Opinion
CASE NO. 12-cv-24106-JLK
11-21-2013
ORDER DENYING DEFENDANTS' AMENDED
MOTION FOR SUMMARY JUDGMENT
THIS CAUSE comes before the Court upon Defendants' Amended Motion for Summary Judgment (D.E. 55), filed September 3, 2013. The Court is fully briefed on the matter. The Court notes Defendants had previously filed a Motion for Summary Judgment which was fully briefed before Defendants filed the instant Motion. See D.E. 35, 41, 45. The instant Amended Motion includes all of the points raised in the original Motion. Therefore, the original Motion is now moot.
Plaintiff filed a Response on September 27, 2013 (D.E. 61) and Defendants Replied on October 7, 2013 (D.E. 65).
I. BACKGROUND
This is a Fair Labor Standards Act ('the FLSA") case and Florida Minimum Wage Act case involving overtime, prompt payment of minimum wage, and retaliatory discharge. D.E. 26. Plaintiff brings the case on behalf of herself and others similarly situated. Defendants are a corporate entity and three individuals.
Defendants move for summary judgment stating:
1) Plaintiff's minimum wage claim for liquidated damages fails because Plaintiff was paid in excess of the minimum wage and she was not paid so late as to create FLSA liability;
2) The retaliation claim fails because Plaintiff ended her employment voluntarily;
3) The overtime claim is barred because Plaintiff is exempt under the FLSA commissions exemption; and
4) Alternatively, the overtime claim is overstated because a two-year statute of limitations applies, Plaintiff cannot recover liquidated damages, and Plaintiff was an exempt administrative salaried person for a portion of the applicable period.
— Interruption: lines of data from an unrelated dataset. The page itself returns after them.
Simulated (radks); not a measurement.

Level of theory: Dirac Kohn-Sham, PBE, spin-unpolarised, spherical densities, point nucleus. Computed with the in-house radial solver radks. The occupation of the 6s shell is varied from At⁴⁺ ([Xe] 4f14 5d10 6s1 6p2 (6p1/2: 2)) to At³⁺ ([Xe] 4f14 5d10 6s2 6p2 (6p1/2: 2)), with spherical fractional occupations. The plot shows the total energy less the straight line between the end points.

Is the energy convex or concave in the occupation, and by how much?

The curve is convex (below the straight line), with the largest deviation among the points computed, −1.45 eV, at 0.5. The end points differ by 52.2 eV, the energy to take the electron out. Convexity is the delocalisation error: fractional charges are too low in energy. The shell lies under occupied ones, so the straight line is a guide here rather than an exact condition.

II. SUMMARY JUDGMENT STANDARD
Summary judgment is appropriate where the pleadings and supporting materials establish that there is no genuine issue as to any material fact and that the moving party is entitled to judgment as a matter of law. See Fed. R. Civ. P. 56; Celotex Corp. v. Catrett, 477 U.S. 317, 322 (1986). A fact is "material" if it is may determine the outcome under the applicable substantive law. Anderson v. Liberty Lobby, Inc., 477 U.S. 242, 248 (1986); Allen, 121 F.3d at 646. If the record as a whole could not lead a rational factfinder to find for the nonmoving party, there is no genuine issue of fact for trial. See Matsushita Elec. Indus. Co. v. Zenith Radio Corp., 475 U.S. 574, 587 (1986). The nonmoving party must show specific facts to support that there is a genuine dispute. Id.
On a motion for summary judgment, the Court must view the evidence and resolve all inferences in the light most favorable to the nonmoving party. See Anderson, 477 U.S. at 255. However, a mere scintilla of evidence in support of the nonmoving party's position is insufficient to defeat a motion for summary judgment. See id. at 252. If the evidence offered by the nonmoving party is merely colorable or is not significantly probative, summary judgment is proper. See id. at 249-50; Matsushita, 475 U.S. at 586. In reviewing the record evidence, the Court may not undertake the jury's function of weighing the evidence properly offered by the Parties. Latimer v. Roaring Toyz, Inc., 601 F.3d 1224, 1237 (11th Cir. 2010) ("[Plaintiff]'s evidence must be taken at face value, and all justifiable inferences are to be drawn in his favor. Neither we nor the district court are to undertake credibility determinations or weigh the evidence.").
III. ANALYSIS
The Court will address each of Defendants' points in turn.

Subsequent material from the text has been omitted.